Russia wasn’t the only thing they were pointing fingers at. Corbyn was woven into the narrative there, lambasted for asking what any county court would demand in a legal trial, They attempted to cast him as Putin sympathiser, Newsnight even going as far as Photoshopping a picture of him in a Greek fisherman’s hat into a red menace with a Kremlin background.
This latest round of media stories are overblown, and come context-free. They say that Labour isn’t taking the problem seriously, except Labour has 70 investigations on the go. Social media posts are being used to target people that did not make them. Art is being wilfully misinterpreted, as in the case of the Brick Lane mural.

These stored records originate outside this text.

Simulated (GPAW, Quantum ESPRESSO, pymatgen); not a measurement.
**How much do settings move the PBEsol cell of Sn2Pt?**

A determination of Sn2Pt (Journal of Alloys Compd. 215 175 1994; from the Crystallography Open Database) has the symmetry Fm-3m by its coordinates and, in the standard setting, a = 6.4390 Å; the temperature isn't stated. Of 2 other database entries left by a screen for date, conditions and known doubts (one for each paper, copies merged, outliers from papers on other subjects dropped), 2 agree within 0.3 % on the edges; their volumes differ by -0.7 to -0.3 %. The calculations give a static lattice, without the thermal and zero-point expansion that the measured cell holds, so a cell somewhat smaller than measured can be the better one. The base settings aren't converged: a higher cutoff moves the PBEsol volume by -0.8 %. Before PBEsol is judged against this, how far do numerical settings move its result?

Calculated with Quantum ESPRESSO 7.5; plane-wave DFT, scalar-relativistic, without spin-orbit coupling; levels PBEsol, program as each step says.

There has been an internal struggle going on within the Labour Party since Corbyn became leader. At that time, many of the party’s governing institutions were in the hands of Blairites, despite the massive shift jn party membership. They did terrible things with that power, such as issue baseless suspensions before important elections, tried to keep their own leader off the ballot in a leadership and disenfranchised of hundreds of thousands of Labour voters, including yours truly.
Today, those internal struggles are largely over with. The NEC has a pro-Corbyn majority, The intake of new MPs in the 2017 election has weakened the dominance of the Blairites in the Parliamentary Labour Party. There is talk of deselecting the members that have been most disloyal, something that we’ll get to do with time.
The only way those MPs keep their jobs is if Labour gets no time to reselect. This is the last throw of the dice for both them and the Tories. I would be entirely unsurprised if there weren’t cross party coordination on these lines. The enemy of my enemy.
Theresa May is not going to want a long campaign. She’ll want a short one that won’t get the time to unravel the way her last one did.
As someone that has my head in a lot of war books recently, this all feels like political artillery, pounding Labour’s credibility with the electorate through a constant stream of propaganda. These barrages cannot be sustained for long, and the ordnance we’ve seen exploding this week has been pretty poisonous. I don’t think it can get much worse without going unpredicably nuclear. That’s why I reckon an election has got to be marching over the horizon.